New play recreates a 1930s nudist camp that resembled a human zoo
By Margie M. Palmer
When most people hear that Balboa Park was once home to what was likely the first, and only nudist park open to the public, the phrase “urban legend” quickly comes to mind.
But during the two-year run of the 1935-36 California-Pacific International Exposition, anyone could pay their hard-earned 75 cents to gain entry to Zoro Garden. Once inside, they could spend as long as they wished watching fellow human beings hang out and move about stark naked.
The elusive details of Zoro Garden have been tracked down by cultural journalist Welton Jones, who along with artist Kate Clark, have fashioned them into a four-act play.
“The Naked Truth: The Rise And Fall Of America’s Only Public Nudist Colony In Four Acts” is part of “Parkeology”: a live event and TV series that unearths lesser known sites and stories of Balboa Park.
Running through June, “Parkeology” hosts events that explore popular and obscure locations in the park — including but not limited to its closeted histories. Clark leads the series in collaboration with the San Diego Art Institute (SDAI).
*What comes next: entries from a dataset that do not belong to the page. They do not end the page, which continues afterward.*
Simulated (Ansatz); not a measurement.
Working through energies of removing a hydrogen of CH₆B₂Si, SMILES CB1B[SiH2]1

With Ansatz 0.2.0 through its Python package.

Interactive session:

When SDAI executive director Ginger Shulick Porcella asked Clark if she wanted to do something on Zoro Gardens, Clark said she jumped at the chance.
“A friend and I wound up putting together a museum display [for the Balboa Park Centennial] that ran from probably January through March of this year, and we realized there was very little material that was left behind. It was treated like a carnival concession,” Clark said. “I first made contact with Welton when I was doing research for the exhibit but I felt like we should do something in the garden itself.”
Jones had written plenty of stories about the park’s history when he worked at the San Diego Union-Tribune, but as he approached retirement, Jones said he felt there were certain areas of the park that were grossly overlooked.
That’s when he started researching Zoro Gardens.
“I don’t need to hear any more stories about the little old lady who planted all the plants,” Jones said, laughing. “The nudist camp happened, it was open to the public and this happened in the middle of the Depression. How is this not widely known?”
The production hopes to answer questions about the nudist colony and comes as close as possible to an actual reenactment, without being a full-blown reenactment.
“Reenactments solidify things as being in the past,” Clark said. “The plan is to have different modern things incorporated, like, there will be a juice there and some people will be wearing Crocs.”
‘The Naked Truth’
The production of “The Naked Truth” will staged on May 22. The 40-minute-long acts will run at 1, 3, 5 and 7 p.m. The event is free and open to the public; reservations are not required.
Clothing is optional (just kidding.)
“The original colony was kind of like a zoo. People could go any time of day between 11 a.m. and midnight, and when they got there, they never knew what the people would be up to,” she said. “Sometimes they’d be playing volleyball, or relaxing, or cooking bacon. I liked the idea of doing a daylong thing so people could filter in and out of the space in a way that it was initially designed for.”
And while the nudists will not actually be nude, because current laws require that people be dressed to a level of nudity that’s appropriate for a public beach, they will be in nude suits.
“Part of this project is about the absurdity of having them in nude suits. Another part involves looking at what was happening during this era that allowed this to occur and asking why that’s not possible now,” Clark said. “My hope is that people realize that people have always been weird. So many people have this attitude about ‘The Past’ that people behaved better, and I think this gives an interesting window into a moment of experimentalism in California that was pre-World War II that was taking place during the Great Depression.”
And while some might think of Zoro Garden as being a “dirty secret” of the past, wondering why its existence would be highlighted as part of a public art project, San Diego Art Institute executive assistant Celia Gold said that the “Parkeology” productions, including “The Naked Truth,” have been a good fit for the SDAI.
“‘Parkeology’ is such a good fit for us because it combines all of the components [of our mission],” she said. “We’re supporting Kate and the artists with whom she’s collaborated, as well as partnering with other museums in Balboa Park to create informative, interactive events that are free and open to the public. [She] put a lot of thought into the various histories she wanted to elucidate and the impacts of foregrounding these often overlooked narratives on the way San Diegans think about the city’s past, its present, and the parameters that we put around imagining its possible futures.”